From Users to Citizens: How to Make Digital Citizenship Relevant
How digital citizenship is protective and relevant to youth – and how to make it even more so.
"Digital citizenship" is a rapidly expanding conversation in the online-safety field. Is it one we should be having? Is it relevant to young people, the "citizens" we all have in mind? On a recent conference panel, Prof. Tanya Byron of the UK seemed to suggest not – too abstract or complicated maybe. I agree with her a lot of the time but not on this point, because I think digital citizenship is what makes online safety relevant to the people Net safety is supposed to protect.
In a participatory media environment, focusing on citizenship helps everybody understand that: 1) they're stakeholders in their own well-being online, 2) they're stakeholders in their community's well-being as well as that of fellow participants (because in a user-driven environment safety can't logically be the sole responsibility of the community's host), and 3) they have rights and responsibilities online. Digital citizens have a right to the support of fellow members, as well as of the community as a whole, and in turn the responsibility to provide support as well as cultivate a supportive environment. As my friends at Childnet International in London say at Digizen.org, digital citizenship is about "using your online presence to grow and shape your world in a safe, creative way, and inspiring others to do the same."
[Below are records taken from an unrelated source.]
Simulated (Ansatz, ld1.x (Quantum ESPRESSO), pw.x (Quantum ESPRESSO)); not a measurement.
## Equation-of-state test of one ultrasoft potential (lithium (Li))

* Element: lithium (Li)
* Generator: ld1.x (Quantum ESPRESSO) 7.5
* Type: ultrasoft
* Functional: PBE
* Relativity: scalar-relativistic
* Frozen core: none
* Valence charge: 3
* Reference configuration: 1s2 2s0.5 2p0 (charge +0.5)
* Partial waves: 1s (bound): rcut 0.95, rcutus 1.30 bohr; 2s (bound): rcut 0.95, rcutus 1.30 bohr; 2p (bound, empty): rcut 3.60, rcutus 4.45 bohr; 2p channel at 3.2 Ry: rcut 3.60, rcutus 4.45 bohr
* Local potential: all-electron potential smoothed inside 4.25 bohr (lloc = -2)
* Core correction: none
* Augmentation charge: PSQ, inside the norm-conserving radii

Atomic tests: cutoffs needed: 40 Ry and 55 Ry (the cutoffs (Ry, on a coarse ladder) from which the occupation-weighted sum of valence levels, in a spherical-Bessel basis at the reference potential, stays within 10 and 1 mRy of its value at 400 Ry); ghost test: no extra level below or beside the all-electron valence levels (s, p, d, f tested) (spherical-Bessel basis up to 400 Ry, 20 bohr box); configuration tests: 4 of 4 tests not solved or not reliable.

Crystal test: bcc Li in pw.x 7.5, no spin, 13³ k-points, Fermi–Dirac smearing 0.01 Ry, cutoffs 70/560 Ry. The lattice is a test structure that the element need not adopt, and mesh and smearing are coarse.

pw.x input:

Two other recent conversations got me thinking about how digital citizenship might be made even more relevant to youth:
- A student on a conference panel saying, "My friends and I never read the terms of service." (Of course not; they're written by lawyers.)
- A colleague in another country wondering if "citizenship" means the same in his country as in mine. ("Digital citizenship" was mentioned a lot at last month's Safer Internet Forum attended by representatives from more than two dozen European countries plus Brazil, New Zealand, and Malaysia - see this account.)
Continuing the latter conversation, I asked my colleague what it meant to people in his country and, reflexively, he mentioned "rights and responsibilities." We all need to talk about this more, probably, but based on what I heard at the Safer Internet Forum and in this conversation, we have a viably universal, workable concept.
Addendum: The social-norming piece
This is an addendum to the commentary above.
About a year ago I heard a great story on NPR about a successful risk-prevention program at the University of Virginia, Charlottesville that "relies on peer counseling, social events and solid information to challenge misperceptions students have about drinking" instead of the less successful rules-and-enforcement programs at most colleges and universities. I thought, "Yes! That's what online-safety education needs!" We'd been working on the "solid information" part for years (often hobbled by misrepresentation of the research in order to scare the public). But more emphasis needed to be on the social and peer-counseling part of this risk-prevention discussion, I thought.